Z. Qin et al., "Demographic information prediction based on smartphone application usage," 2014 International Conference on Smart Computing, Hong Kong, 2014, pp. 183-190.
Demographic information is usually treated as private data (e.g., gender and age), but has been shown great values in personalized services, advertisement, behavior study and other aspects. In this paper, we propose a novel approach to make efficient demographic prediction based on smartphone application usage. Specifically, we firstly consider to characterize the data set by building a matrix to correlate users with types of categories from the log file of smartphone applications. By considering the category-unbalance problem, we predict users’ demographic information and propose an optimization method to further smooth the obtained results with category neighbors and user neighbors. The evaluation is supplemented by the dataset from real world workload. The results show advantages of the proposed prediction approach compared with baseline prediction. In particular, the proposed approach can achieve 81.21% of Accuracy in gender prediction. While in dealing with a more challenging multi-class problem, the proposed approach can still achieve good performance (e.g., 73.84% of Accuracy in the prediction of age group and 66.42% of Accuracy in the prediction of phone level).
Identifying the Dataset
Network enabled technologies intricately connect virtual and demographic information. Therefore, demographic information is accessible via app and smartphone usage to enhance behaviour studies, user interfaces, and advertising efforts.
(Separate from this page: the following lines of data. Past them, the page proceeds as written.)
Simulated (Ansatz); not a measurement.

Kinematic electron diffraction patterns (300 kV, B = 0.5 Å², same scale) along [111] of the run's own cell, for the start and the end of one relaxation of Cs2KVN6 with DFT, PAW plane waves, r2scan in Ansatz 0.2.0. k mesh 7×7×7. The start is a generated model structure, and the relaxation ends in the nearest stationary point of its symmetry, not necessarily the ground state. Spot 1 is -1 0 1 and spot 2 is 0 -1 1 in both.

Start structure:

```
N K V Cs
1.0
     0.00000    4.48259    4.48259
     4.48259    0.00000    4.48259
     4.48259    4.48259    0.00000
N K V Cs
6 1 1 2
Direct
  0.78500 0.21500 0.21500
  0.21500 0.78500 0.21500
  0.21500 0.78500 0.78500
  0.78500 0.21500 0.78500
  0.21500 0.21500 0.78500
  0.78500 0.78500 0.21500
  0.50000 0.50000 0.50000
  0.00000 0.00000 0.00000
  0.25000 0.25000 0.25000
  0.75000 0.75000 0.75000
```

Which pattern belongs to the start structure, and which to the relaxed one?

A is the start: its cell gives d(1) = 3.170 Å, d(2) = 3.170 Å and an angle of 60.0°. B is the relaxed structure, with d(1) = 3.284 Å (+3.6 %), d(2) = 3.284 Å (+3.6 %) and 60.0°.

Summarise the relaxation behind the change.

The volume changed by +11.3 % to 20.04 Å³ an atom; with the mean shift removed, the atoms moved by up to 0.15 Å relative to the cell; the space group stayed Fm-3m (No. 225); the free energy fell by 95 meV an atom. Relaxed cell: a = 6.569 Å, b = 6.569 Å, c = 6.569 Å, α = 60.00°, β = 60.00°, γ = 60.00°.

The dataset includes four months of smartphone application load and usage obtained from 31,660 users who are registered with one network service provider. More specifically, the log includes the amount of entries from within the app that derive resources from the internet. This dataset includes 179,954,181 entries. Each entry is identified by a numerical code and internet resource. Internet resources and categories are matched with one another through Regular Expression Matching, thus, matching entries themselves to categories. Categories of user interests are modeled on a weighted graph and the frequency of category requests by users is modeled via an adjacent matrix.
This method follows a series of steps. First, the authors draw correlations between different demographic groups with the classifier by defining specific and granular user interests. They then build a matrix which corroborates search entries on smartphone apps with types of entry categories - prior probabilities of interest categories are weighted against request times and frequency to mitigate prediction bias. Additionally, the authors evaluate the stability of baseline predictions and ensure that the dataset is sufficient in terms of volume and period of study. After applying a Bayes-based classifier to predict demographic attributes, the results are optimised via category and user neighbour information through an adjacent matrix. To limit the noise of repeating and leveraging neighbour user data, the authors use a Singular Value Decomposition as an algorithm to factorise and simplify sparse matrix data. Finally, they conduct an evaluation by testing a ground-truth dataset of web application usage and searches.
Key Assumptions Stated by Authors
The authors claim that topic searches for applications are distinct relative to web pages. Search options are limited and people of different ages or genders are likely to have specific motivations for using the same app.
In terms of methods, the authors posit that category and user smoothing, neighbour data, and larger datasets guarantee better results for gender rather than age because gender is a more definitive attribute. Moreover, the correlation between interest categories and gender may be stronger than with age.
The authors neglect to clearly outline how and why certain interest categories and user neighbours networks are assigned to certain genders. For the most part, the categorisations are based entirely on stereotypes, reverting to conventional norms such as shopping interests for females and sports for males. The 10-fold cross validation, intermittent evaluations, and adjacent matrices serve to reiterate these assumptions throughout the experimentation process - the only factors evening results out include frequency, request time, and prior probability (which is also grounded largely on stereotypes). Furthermore, because this dataset is new relative to web browsing history and text-based analysis, the differences in accuracy between classic classifiers and this approach are potentially exaggerated.
Evaluation was built into the entirety of the design process - the approach was disaggregated in order to accommodate for this iterative evaluation technique. Prediction performance is evaluated against accuracy, precision, recall, and F1 scores.
The authors note, after testing various datasets collected over a range of durations, that increasing the duration of training datasets yields better results.
While testing the dataset with classic classifiers (Logistic, Naive-Bayes, and Decision Tree), all three performed similarly when predicting gender - around 60% accuracy. Meanwhile, smartphone usage analysis resulted in greater prediction accuracy. Of course, smartphone usage has proliferated widely in the recent past. However, this is only the case in a limited number of contexts. It focuses on a niche of the population that has access to data, availability to a wide array of apps, can afford a smartphone, and is limited to one service provider which may further price out potential research subjects. That said, we cannot assume phone plan consumers consent to this kind of research and data collection. However, these exclusion criteria elucidate the limited relevance and applicability of this study among less affluent and increasingly censored contexts.